Army Corps Crab Bank island restoration project moves forward

VIDEO: Army Corps Crab Bank island restoration project moves forward

MOUNT PLEASANT, S.C. (WCSC) - With renewed momentum, a project to restore a bird sanctuary in the Charleston harbor will move forward with the support of local conservation groups, state and federal organizations.

The U.S. Army Corps of Engineers is working with the South Carolina Department of Natural Resources, the Town of Mount Pleasant and other groups to move move nearly 660,000 cubic yards of sediment from the Charleston harbor deepening project to restore 80 acres of Crab Bank.
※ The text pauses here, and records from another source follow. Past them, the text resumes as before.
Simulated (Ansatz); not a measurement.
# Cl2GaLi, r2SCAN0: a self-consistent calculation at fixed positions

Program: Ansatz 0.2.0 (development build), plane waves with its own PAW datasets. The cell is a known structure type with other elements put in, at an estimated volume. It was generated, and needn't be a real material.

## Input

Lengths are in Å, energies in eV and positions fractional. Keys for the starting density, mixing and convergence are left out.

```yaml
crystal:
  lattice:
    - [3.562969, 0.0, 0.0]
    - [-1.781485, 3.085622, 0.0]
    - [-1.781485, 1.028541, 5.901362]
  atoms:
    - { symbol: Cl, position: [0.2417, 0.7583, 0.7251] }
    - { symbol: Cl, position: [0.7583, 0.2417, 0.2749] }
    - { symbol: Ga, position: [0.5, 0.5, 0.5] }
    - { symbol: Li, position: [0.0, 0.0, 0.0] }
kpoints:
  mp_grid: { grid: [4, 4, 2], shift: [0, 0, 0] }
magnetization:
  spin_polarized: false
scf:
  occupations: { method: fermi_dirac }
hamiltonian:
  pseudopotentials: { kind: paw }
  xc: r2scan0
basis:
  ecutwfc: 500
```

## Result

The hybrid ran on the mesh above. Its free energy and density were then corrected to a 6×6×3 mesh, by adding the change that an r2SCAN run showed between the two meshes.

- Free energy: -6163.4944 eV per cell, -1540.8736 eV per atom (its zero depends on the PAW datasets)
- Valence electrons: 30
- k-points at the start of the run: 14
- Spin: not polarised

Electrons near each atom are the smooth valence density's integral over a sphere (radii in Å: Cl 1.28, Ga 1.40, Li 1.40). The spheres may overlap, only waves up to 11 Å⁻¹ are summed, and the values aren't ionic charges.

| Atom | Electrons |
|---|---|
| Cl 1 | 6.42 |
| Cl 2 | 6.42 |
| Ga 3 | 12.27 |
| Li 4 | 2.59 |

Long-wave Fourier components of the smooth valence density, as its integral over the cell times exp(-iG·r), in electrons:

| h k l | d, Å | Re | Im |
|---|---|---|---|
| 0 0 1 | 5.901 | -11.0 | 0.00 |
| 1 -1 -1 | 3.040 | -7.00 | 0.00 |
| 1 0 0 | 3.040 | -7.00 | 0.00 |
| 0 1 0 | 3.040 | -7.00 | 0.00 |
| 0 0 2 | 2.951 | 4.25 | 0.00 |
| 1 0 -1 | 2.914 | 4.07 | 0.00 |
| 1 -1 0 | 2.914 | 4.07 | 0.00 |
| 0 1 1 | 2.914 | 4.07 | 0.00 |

Crab Bank is an island and bird sanctuary near Shem Creek.

Chris Crolley with Coastal Expeditions said over decades, he has seen the island's size diminish, and with it, the number of birds that call it home.

"We watched Crab Bank over the last 15 years especially, dwindle and dwindle," Crowley said. "It's underwater at high tide."

After the original plans were announced, the Town of Mount Pleasant hired an engineering firm to conduct a study on the project's impacts to the area. While mayor Will Haynie expressed concerns around possible erosion to the area or barriers to neighboring Shem Creek, he said they welcome the opportunity to work with the Corps on a safe and strategic placement for the materials.

“The restoration of Crab Bank must protect these natural resources from man-made shallowing. In this regard, the placement location of the dredged spoil is critical," Haynie said in a statement. "This is now an opportunity for Mount Pleasant, the U.S. Army Corps of Engineers, the South Carolina Department of Natural Resources, our Federal representatives, and local leaders to join together to ensure that we have a pelican rookery without sacrificing Mount Pleasant to build it."

Construction is set to begin in 2021 with Norfolk Dredging Company. The Corps is funding $150,000 of the project, while SCDNR will provide $80,000.

Conservationists hope the project will be a start to others like it in the future.

“This beneficial use project is rare,” Emily Cedzo, with the Coastal conservation league said. "We have not seen something like this in South Carolina. so we really have the opportunity to create precedent here and a really good example that can not only be utilized in the future in our state, but in other states around the country.